Data Reduction Deep Dive: Is Thin Provisioning Data Reduction?

Modern all-flash arrays now, as a necessity, need to feature data efficiency technologies such as deduplication, compression, and thin provisioning to help manage-down the cost of storage in a world of constant storage growth. These new technologies are a boon for the customer in terms of saving money, but add some complexity to the process of planning for storage purchases and managing growth. How much storage do I need to buy to store “x” amount of data – today and tomorrow?

To add to the confusion – vendors define data efficiency technologies differently, and often try to be very broad in their definitions, claims, and measuring techniques around data reduction to show “the best” data reduction. While this might be helpful for marketing – it isn’t always helpful for real capacity planning.

In this blog post we aim to explain the different forms of efficiency technologies, and discuss how best to use them to plan for your storage capacity needs, as well as compare results between vendors in PoC testing.

Data Reduction and Capacity Efficiency: What’s the difference?

Before diving deep into Thin Provisioning, it’s important to recognize that there are two types of efficiency technologies: capacity efficiency and data reduction.

Capacity efficiency technologies either avoid or free the “unused” capacity within a storage volume so that it is available for use by other volumes, thereby increasing storage efficiency. Examples of capacity efficiency technologies include Thin Provisioning, Zero Detection, and Unmap.

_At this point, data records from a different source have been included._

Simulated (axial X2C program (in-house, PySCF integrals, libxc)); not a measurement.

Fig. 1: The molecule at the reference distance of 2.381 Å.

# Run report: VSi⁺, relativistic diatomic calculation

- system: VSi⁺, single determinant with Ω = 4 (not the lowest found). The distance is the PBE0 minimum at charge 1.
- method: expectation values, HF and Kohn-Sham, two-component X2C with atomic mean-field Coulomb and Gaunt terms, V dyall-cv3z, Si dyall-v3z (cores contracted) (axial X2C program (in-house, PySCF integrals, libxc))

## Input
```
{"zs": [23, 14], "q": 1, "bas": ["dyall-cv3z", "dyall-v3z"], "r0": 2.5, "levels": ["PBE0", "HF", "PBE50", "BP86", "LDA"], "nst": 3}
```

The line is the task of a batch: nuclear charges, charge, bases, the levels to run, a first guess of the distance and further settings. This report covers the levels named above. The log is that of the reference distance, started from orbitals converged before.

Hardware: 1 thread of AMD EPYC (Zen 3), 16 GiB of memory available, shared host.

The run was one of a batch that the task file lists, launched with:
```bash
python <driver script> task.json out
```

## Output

Data reduction technologies reduce the actual size of the data. For example, 10TBs of data may be reduced down to 2TBs with 5-to-1 data reduction. Examples of data reduction technologies include Deduplication, Compression, Pattern Removal, and Copy Reduction (for clones and xCopy commands, not snapshots). Data reduction results in two important benefits: it allows you to address your usable capacity needs with a smaller amount of raw capacity, thereby lowering the $/GB usable, and it maximizes the lifespan of flash by reducing the write IOs to flash. Note: While data reduction technologies had some limited applicability to traditional disk storage arrays, they suffered from poor performance and thus were targeted towards Tier 2 workloads. The advent of all-flash arrays with much higher flash performance and purpose-built designs enabled data reduction to be brought into Tier 1 workloads with consistent and predictable performance.

Thin Provisioning explained

Over a decade ago, the only supported storage provisioning approach was Thick Provisioning. When you created a storage volume, 100% of the usable capacity that was needed to support the volume size was reserved immediately by the storage array for use by that storage volume. Creation of a 500GB volume would result in 500GB of usable capacity being reserved. Yet, applications wrote to storage over time – leading to wasted capacity that was reserved upfront and remained unused for years.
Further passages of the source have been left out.